For the second-stage residual correction, an individual RF model was trained for each energy loads. The RF models used the RFECV-selected feature subsets concatenated with the preliminary MTL-LSTM forecasts to learn the residual patterns that the deep network did not fully capture. The primary RF hyperparameters—including the number of trees, maximum depth, and minimum samples per leaf—were determined through grid search combined with a rolling time-series cross-validation procedure. This residual-learning configuration enables the RF to model localized fluctuations and non-stationary behaviors present in the residual sequences.

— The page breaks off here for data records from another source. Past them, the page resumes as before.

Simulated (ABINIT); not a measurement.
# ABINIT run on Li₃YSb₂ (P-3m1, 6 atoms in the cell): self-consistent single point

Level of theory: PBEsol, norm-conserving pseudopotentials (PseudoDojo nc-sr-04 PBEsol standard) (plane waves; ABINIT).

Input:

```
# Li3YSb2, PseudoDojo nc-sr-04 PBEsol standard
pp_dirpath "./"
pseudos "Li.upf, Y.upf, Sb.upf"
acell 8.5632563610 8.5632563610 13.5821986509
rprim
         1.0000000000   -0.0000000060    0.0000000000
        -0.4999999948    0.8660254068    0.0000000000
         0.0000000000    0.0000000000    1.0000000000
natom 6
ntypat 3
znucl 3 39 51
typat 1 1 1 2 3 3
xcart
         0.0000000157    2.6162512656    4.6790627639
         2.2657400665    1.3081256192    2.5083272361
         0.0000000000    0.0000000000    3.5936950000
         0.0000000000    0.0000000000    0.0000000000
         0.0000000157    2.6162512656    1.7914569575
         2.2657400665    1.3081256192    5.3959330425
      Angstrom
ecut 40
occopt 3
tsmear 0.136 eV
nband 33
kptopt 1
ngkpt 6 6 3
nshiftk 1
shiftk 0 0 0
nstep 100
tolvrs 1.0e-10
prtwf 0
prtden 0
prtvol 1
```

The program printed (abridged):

All experiments were conducted on a personal workstation equipped with a 12th Gen Intel Core i5-12600KF CPU (3.70 GHz), 16 GB of RAM, and an NVIDIA GeForce RTX 4060 Ti GPU with 8 GB of dedicated memory. The implementation was developed in Python 3.9.10, with the deep learning components built using PyTorch 2.0.1 and the RF models implemented via scikit-learn 1.6.1. This hardware–software configuration ensures stable computational performance and reproducibility across all experiments.
4.2. Experimental Results
To comprehensively evaluate the performance of the proposed hybrid RFECV + MTL-LSTM-RF model in park-level energy station load forecasting, a comparative analysis was conducted against four benchmark models: RFECV + MTL-LSTM, Pearson-Correlation-Filtered MTL-LSTM (Pearson + MTL-LSTM), MTL-LSTM, and the conventional LSTM. All models were trained and tested on identical datasets, using the same input features, normalization procedures, and hyperparameter configurations to ensure fair comparability.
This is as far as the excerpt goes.